ACCU Online: The ABC++ of Programming and Polymorphism

By Ralph McArdell

10 May 2021

ACCU 'local' online events is pleased to welcome Richard Park who will be telling us about A Programming Language and Phil Nash who will fill in languages from B to C - and beyond - while presenting 'Polymorphism À La Carte'

The event will be hosted, virtually, on Remo. This will also give us the social and networking aspect of meet-ups that we miss from the in-person version.

When: Thursday, 20th May 2021, 19:00 start.
Duration: Around 2 hours.
Where: A link to the event will be sent to those who RSVP as attending nearer the time.
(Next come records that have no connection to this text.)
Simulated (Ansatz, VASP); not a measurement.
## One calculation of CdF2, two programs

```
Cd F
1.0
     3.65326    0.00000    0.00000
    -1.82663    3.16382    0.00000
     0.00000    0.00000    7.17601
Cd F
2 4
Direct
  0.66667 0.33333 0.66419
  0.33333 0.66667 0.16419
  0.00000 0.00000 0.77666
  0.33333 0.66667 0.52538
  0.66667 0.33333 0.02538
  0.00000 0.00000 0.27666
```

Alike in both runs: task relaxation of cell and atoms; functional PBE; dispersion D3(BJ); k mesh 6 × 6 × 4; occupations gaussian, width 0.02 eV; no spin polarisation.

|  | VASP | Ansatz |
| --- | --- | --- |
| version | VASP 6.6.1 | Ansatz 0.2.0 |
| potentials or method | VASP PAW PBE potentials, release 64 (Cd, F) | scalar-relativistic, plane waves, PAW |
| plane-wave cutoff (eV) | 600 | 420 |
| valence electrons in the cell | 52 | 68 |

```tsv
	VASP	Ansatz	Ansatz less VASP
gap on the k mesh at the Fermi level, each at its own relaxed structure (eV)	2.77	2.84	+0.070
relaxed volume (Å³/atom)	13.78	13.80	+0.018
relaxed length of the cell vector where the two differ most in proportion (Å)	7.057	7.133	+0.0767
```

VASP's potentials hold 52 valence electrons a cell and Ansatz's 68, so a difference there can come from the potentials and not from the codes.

To attend: Please sign up on the ACCU London event page:

Programme (times are approximate):

19:00 Intro and News

19:10 A Programming Language for Thinking about Algorithms - Richard Park

Being able to code isn't enough. You have to be able to reason about your algorithms if you want to get them right. Just like the symbolic notation of traditional mathematics allows you to think about your formulas, so too, a programming language inspired by traditional mathematical notation can aid your thinking about problems and the code used to solve them.

This session presents APL and its benefits for high-level development and comparison of algorithms, leading to an intuition about performance, for example in the context of memory access and amenability to GPU computing.

20:00 Break

20:15 Polymorphism À La Carte - Phil Nash

If we've been using C++ family languages (including Java, C#, D etc) we may have a narrow idea of how polymorphism works. In this talk we'll present several different ways to do polymorphism, in a few different languages, along with their respective trade-offs, and conclude that, ideally, we'd have access to several approaches so we can pick the right one for the moment. Clojure does just that, coining the term Polymorphism À La Carte, and we'll hint at a C++ library that can do so, too. We'll do this in the context of the historical family tree of languages that C++ grew up in.

21:00 Talks end -- socialising in Remo

About the speakers:

Richard Park works for Dyalog, a modern APL implementor, teaching both novices and more experienced users about traditional and modern APL.

Phil Nash is the original author of the C++ test framework, Catch2, and composable command line parser, Clara. As Developer Advocate at JetBrains he's involved with CLion and ReSharper C++. He's also the organiser of C++ London and C++ on Sea, as well as co-host and producer of the podcast. More generally he's an advocate for good testing practices, TDD and using the type system and functional techniques to reduce complexity and increase correctness. He's previously worked in Finance and Mobile offers training and coaching in TDD for C++.